Shanghai’s Shanda Games received a $1.9 billion buyout offer from its major shareholders, who want to take the online game company private.
Publicly traded Shanda makes things such the free-to-play multiplayer online role-playing game World Zero. The company is one of a number of large public game companies with a focus on the Chinese online market. And it’s part of a financial trend: rival game publisher Giant Interactive Group also received an offer from its chairman Yuzhu Shi in November to go private at a valuation of $2.8 billion.
The company said it received a proposal from its controlling shareholder, Shanda Interactive Entertainment Ltd., an affiliate of Primavera Capital, to take the company private for $3.45 a share for class A shares, or $6.90 a share per American depositary share. That amounts to $1.9 billion, or a premium of 21.3 percent to the company’s American depositary shares in the U.S.
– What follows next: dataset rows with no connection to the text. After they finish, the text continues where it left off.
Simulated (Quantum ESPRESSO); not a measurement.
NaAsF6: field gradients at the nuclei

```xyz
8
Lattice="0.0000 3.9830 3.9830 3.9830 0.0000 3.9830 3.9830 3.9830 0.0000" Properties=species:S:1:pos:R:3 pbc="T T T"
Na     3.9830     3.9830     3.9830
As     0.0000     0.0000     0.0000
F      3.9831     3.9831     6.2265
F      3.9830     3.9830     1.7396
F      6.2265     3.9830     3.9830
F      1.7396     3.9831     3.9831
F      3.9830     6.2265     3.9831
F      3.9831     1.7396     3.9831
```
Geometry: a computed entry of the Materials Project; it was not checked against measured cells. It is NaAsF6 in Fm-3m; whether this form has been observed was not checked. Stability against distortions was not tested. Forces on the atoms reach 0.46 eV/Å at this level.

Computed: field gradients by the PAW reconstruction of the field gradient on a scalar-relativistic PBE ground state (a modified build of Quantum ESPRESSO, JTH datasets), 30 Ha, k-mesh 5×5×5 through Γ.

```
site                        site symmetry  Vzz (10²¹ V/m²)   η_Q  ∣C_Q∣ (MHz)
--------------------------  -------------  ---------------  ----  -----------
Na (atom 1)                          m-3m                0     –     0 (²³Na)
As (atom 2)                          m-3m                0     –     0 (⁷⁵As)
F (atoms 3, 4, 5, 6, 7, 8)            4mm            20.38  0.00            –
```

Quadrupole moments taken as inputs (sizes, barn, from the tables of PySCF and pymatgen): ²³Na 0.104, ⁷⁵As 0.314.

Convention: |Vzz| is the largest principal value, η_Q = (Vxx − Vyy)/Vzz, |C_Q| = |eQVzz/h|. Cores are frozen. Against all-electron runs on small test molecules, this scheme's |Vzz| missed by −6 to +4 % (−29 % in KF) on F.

The consortium’s members already own 76.2 percent of the company’s shares. It plans to finance the deal with a combination of equity and third-party debt. The company said its board will form a committee of independent directors to evaluate the proposal.
As of today, the Consortium members beneficially owned, in the aggregate, approximately 76.2 perecent of the company’s outstanding shares. Shanda’s stock price has risen 83 percent in the past year, and shares are up 12 percent today to $6.34 in ADS trading.